Natural gas prices rose nearly two percent in American trade as the dollar index fell according to their inverse relation, following earlier data from the U.S., the world's largest energy consumer, including the EIA report on U.S. natural gas storage, showing a more-than-expected drawdown last week.
As of 08:24 GMT, natural gas futures due on April 15 rose 1.69% to $2.950 per million British thermal units from the opening of $2.901, with an intraday high at $2.983, and a low at $2.889, while the dollar index fell 0.17% to 101.90 from the opening of 102.14.
Earlier U.S. data showed unemployment claims rose to 243 thousand in the week ending March 4, up from 223K in the previous reading, while analysts expected 239K, while continuing claims fell by 6 thousand to 2.058 million in the week ending February 28 from 2.064 million in the previous reading, while analysts expected 2.062 milliom.
In a separate report, U.S. import prices rose 0.2% m/m in February, slowing down from January's 0.4% rise, while analysts expected a 0.1% gain.

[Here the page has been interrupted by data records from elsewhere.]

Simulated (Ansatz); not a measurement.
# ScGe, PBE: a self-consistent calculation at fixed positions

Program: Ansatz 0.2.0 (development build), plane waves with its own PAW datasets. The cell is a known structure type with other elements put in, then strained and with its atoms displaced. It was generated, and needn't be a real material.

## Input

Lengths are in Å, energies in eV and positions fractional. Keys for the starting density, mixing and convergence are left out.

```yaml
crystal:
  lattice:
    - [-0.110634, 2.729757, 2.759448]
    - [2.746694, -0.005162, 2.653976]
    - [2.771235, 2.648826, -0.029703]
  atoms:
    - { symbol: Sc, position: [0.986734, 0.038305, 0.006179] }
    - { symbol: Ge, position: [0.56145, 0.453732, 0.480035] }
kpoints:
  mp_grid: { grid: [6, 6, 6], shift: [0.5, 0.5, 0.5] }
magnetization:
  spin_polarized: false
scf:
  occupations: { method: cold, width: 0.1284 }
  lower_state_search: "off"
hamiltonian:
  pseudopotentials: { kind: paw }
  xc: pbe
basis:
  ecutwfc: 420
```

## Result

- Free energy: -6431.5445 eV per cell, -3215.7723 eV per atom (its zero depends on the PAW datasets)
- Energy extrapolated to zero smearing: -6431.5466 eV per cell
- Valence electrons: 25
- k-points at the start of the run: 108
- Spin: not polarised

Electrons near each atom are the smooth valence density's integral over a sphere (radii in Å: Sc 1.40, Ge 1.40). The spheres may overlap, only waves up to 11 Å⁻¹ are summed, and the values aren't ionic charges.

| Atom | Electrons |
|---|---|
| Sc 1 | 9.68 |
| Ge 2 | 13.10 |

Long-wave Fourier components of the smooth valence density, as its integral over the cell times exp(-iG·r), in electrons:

Similarly, the Energy Information Administration's report on U.S. natural gas storage showed a drawdown of 68 billion cubic feet in the week ending March 3, compared to a 7B buildup in the previous reading, while analysts expected a 59B drawdown, with the total now reaching 2.295 trillion cubic feet, compared to 2.363 trillion in the previous reading, becoming thereafter lower than the total in the same period of 2016 at 2.487 trillion, while above the five-year average of 1.932 trillion.